Korero Mai, Korero Atu
“Speak up, speak out”
Kaitiakitanga
Guardianship, stewardship, trusteeship. In psychology you are the guarding the lives and feelings of others. You are responsible for protecting them.
Tapu
Sacred, under the protection of atua (gods). Potential that exists within every human person, and is inherited at birth.
People still have a base level of tapu in mundane everyday contexts, and for someone to treat another disrespectfully is considered a whakanoa, an attempt to diminish their tapu.
Noa
The opposite state of being as tapu, ‘ordinariness’ which defines people as human beings. Here, this can occur through karakia, consuming food, to lift a behavioural restriction.
Mana
A supernatural force in a person, place or object.
Mauri
the “physical life principle”, that is the esscense which brings life to the physical whether that be human, flora, fauna, or marine life.
3 F’s of Maori identity
Fixed, forced, fluid:
Fixed — Ancestral aspects of identity, including whakapapa and blood ancestry. This is the foundational aspect of being Maori.
Forced — Identities constrained by social, historical, or external forces, including marginalization, colonization, and societal imposition (e.g., being identified by others or facing negative stereotypes).
Fluid — The identity which the individual has agency over, one’s own interpretation of their indigenous identity. It highlights that there is no one way of being Maori.
Traditional Maori beliefs and the culture of New Zealand.

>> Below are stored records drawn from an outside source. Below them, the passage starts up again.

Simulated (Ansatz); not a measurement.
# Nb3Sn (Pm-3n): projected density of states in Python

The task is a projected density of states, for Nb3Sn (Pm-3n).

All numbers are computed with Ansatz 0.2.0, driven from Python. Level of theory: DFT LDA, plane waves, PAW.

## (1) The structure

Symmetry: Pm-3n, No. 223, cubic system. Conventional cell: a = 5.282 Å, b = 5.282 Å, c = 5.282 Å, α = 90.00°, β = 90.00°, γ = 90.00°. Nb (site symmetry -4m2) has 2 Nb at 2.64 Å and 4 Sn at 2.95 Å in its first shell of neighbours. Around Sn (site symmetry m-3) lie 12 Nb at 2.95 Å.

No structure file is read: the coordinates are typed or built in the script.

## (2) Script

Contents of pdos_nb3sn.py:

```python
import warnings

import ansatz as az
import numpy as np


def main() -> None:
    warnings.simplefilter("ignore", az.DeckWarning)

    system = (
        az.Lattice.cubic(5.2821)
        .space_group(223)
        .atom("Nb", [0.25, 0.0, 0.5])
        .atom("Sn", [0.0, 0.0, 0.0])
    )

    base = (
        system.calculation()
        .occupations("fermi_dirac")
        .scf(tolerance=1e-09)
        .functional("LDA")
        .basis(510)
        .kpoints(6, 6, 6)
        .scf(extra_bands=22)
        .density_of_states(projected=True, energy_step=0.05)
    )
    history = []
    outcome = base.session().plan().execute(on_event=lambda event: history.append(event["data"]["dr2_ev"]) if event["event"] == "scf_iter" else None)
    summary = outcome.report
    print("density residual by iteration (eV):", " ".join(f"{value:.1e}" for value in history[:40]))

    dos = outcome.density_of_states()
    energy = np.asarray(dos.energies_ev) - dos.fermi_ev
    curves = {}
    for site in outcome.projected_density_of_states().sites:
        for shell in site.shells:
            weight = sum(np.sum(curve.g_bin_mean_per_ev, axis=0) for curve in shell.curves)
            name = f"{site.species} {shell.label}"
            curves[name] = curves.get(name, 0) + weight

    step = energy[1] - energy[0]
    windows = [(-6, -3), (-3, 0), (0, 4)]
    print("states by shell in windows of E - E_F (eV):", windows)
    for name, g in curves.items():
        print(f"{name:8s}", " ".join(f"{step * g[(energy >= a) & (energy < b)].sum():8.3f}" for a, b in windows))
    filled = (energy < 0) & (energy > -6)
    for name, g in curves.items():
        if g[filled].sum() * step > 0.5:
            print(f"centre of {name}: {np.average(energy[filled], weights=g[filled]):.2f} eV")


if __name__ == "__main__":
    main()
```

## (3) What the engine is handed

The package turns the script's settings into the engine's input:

Maori identity is constructed based on:
The Cartesian dualistic notion of self
A Western psychological notion that a person is a separate entity from others and the environment.
Turangawaewae
“Traditional place to stand/the right to stand”, the Maori notion of sense of self. Unlike Western models that often view the self as an isolated entity, it situates the self as inherently interconnected with environment, ancestors, and whānau.
Connections
Maori often draw on - to describe who they are.
Whanau
Family and extended family — an important value for Maori.
Sometimes the blood family is not a safe place for some Maori, and they may consider others as such.
Hapu
Subtribe (division of Maori people or a community), also means “pregnancy”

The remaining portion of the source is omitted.